This dissertation examines the Lithuanian national experience during the triple occupation immediately before, during and in the decade after World War II. Lithuanian nationalism first developed at the end of the nineteenth century as Lithuanian culture was allowed to flourish for the first time under Russian rule. Lithuania joined a new global national movement as numerous ethnic groups sought to gain national recognition. Lithuania gained its independence from Russia following World War I. In the following decades the Lithuanian nation was established for the first time. External pressures from Germany, Poland, and the Soviet Union during the interwar period served to reinforce Lithuanian nationalism, and also to redefine it.

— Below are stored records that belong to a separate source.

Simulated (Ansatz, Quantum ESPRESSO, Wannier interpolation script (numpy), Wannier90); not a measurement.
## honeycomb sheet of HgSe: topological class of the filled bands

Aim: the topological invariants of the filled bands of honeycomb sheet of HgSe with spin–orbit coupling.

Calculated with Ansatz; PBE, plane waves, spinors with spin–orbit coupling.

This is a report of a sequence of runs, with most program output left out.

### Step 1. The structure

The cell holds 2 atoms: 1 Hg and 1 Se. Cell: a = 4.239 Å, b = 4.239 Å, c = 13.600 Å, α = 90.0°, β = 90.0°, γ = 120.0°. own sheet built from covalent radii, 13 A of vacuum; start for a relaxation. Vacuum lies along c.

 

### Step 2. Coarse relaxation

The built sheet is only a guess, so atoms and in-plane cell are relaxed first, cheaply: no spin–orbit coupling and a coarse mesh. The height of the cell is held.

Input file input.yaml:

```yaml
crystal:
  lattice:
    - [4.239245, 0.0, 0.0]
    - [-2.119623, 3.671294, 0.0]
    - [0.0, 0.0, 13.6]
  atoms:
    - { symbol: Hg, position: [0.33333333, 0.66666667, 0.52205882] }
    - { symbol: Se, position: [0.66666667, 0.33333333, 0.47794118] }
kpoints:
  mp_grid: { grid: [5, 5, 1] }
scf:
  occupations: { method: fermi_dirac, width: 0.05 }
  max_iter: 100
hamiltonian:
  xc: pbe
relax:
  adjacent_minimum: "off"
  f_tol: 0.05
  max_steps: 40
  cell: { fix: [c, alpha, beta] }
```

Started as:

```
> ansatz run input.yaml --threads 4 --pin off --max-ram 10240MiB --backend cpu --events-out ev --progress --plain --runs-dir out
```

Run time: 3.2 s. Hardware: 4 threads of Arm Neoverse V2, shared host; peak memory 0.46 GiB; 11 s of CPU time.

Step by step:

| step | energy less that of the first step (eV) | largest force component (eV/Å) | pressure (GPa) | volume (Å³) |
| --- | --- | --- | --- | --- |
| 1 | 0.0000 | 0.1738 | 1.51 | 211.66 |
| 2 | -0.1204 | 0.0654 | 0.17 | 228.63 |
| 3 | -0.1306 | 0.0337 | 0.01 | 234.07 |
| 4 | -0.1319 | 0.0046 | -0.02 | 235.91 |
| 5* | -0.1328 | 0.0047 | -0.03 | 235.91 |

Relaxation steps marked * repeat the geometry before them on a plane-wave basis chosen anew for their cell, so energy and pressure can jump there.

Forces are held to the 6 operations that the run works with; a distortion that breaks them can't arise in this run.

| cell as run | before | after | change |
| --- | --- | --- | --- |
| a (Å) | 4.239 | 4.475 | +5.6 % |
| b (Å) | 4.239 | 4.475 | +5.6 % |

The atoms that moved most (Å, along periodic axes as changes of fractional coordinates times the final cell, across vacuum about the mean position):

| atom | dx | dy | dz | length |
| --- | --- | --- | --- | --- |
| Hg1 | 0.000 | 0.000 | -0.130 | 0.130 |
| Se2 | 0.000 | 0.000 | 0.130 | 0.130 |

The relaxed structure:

With the onset of the Second World War and the Soviet occfupation of the nation, Lithuanian nationalism focused on repulsing from without rather than unity from within. Much like the other states of Eastern Europe, the onset of World War II in Lithuania saw the development of fierce national resistance to Soviet occupation policies and collaboration with German occupation forces. Lithuanians on their own, and under the auspices of German occupation, participated in the ethnic cleansing of the Lithuanian Jewish population during the war. Following the war, the Soviets again occupied Lithuania and sparked the resumption of Lithuanian armed resistance. For the first few years of post-war occupation, the Lithuanian partisan movement successfully thwarted the Sovietization of their nation. By 1948, however, Soviet secret police forces implemented new policies of deception and infiltration to destroy the partisan movement from within. These policies largely worked to incapacitate Lithuanian resistance and the Soviets managed to use the faltering movement to ensnare Western trained agents as well.
Lithuania under the triple occupation is a crucible of twentieth century nationalism. The Lithuanian nationalist movement, shaped by occupation, resistance, and collaboration during the war, served as a precursor for the national movements that would follow. The new nationalist movements of the twentieth century would be based on short and intense experiences of national consciousness-building and forged by antagonism to others. Many of these new nationalist movements, from Kenya to Serbia, would be built on resistance to foreign imposition, or the elimination of perceived enemies from within.
An examination of twentieth century Lithuanian nationalism reveals three significant phases that coincide with three larger periods of nationalist resurgence. The first such period occurred following World War I when large empires disintegrated and the ethnic groups within sought to take advantage as successor states. The years immediately following the second world war also saw renewed nationalist activities, as new political entities were formed and former colonies emerged from the shroud of imperialism, new calls for self-determination were heard, and new nations gained independence. Finally, the fall of the Soviet Union saw a nationalist resurgence within the former Soviet bloc nations.
Each instance provided opportunities for numerous groups from Africa to Asia to Europe to voice national aspirations and pursue some semblance of political autonomy. Lithuanians took part on every occasion. In this manner, the global connections inherent in the study of Lithuanian resistance had emerged. Any study into the nature of Lithuanian resistance and collaboration surrounding the wartime period necessitates a study of Lithuanian nationalism. Any study of Lithuanian nationalism requires a look at the broader history of twentieth century nationalism and its numerous manifestations throughout the world. In this way, we see that Lithuanian nationalism, armed resistance, and collaboration did not occur in a vacuum, but were part of much larger global processes.